Then another media campaign is begun and hope springs anew in you and the public and fund managers. Then the specialist increases price to sell you the shares he has bought on the way down.

 He's got you coming and going.  This is true of funds and is true of the public and is true of at-home traders.

 All this stuff about Excel, financial gibberish, accounting hokey, history of events, news, is delusion.

 *Credit to Richard Ney for original exposition of this subject.

**Funds such as Fidelity are also Specialists, have own seats. If you have an account with them they always know where your vulnerability is.  And they profit by this.  In the case of Fidelity, I was told by one of their employees "Fidelity wants ALL the money."  They got 95 grand from me personally; from a half-million others also.  Lack did not get it, Fidelity did - as an insider to stock I held and as a specialist.

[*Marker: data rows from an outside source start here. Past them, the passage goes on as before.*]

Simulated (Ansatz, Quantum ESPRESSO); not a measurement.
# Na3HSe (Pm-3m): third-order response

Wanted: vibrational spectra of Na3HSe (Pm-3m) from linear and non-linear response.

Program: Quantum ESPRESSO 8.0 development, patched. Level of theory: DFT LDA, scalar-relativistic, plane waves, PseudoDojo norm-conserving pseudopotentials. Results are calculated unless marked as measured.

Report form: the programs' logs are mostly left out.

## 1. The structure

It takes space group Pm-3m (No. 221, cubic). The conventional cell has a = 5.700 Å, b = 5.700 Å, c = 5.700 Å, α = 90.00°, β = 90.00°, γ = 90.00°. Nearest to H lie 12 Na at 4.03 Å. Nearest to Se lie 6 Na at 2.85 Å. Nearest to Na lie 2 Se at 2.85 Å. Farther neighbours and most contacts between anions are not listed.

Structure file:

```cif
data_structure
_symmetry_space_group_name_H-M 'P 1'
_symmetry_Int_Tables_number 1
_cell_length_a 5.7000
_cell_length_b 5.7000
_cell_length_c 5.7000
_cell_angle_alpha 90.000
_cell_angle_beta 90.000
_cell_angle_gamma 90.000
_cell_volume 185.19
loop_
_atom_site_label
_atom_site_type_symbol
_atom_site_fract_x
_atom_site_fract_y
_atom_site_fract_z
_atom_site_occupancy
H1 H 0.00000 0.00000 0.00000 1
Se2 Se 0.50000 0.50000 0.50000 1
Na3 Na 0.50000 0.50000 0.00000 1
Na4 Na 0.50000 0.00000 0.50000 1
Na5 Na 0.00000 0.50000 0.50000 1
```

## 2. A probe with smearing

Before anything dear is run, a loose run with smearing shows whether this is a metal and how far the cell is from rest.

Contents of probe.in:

***Also miffed about all the crap I read about markets.

Victor Niederhoffer:  Let me applaud Mr. Ken Smith's recent insightful post on specialists. I have studied them for 50 years. In fact, got all the books that had specialists' books in them, and combined them for the first composite book published in one of my early articles ( in 1895).

Martin Knight: So a contemporary of Abelson?

Victor Niederhoffer: In response to the always erudite Mr. Knight's query as to whether I a contemporary of
Abelson, I will violate our rules once more and hope that no one will ever follow in this tradition, be he Don Quixote, a composer or not and say: "Nay, I'm not a contemporary of Abelson. I'm much too old and
feeble for that. I'm a contemporary of Philip Carret, whose grandfather was born in the 18th century (albeit I regrettably do not plan to meet that god-fearing man in the next world.)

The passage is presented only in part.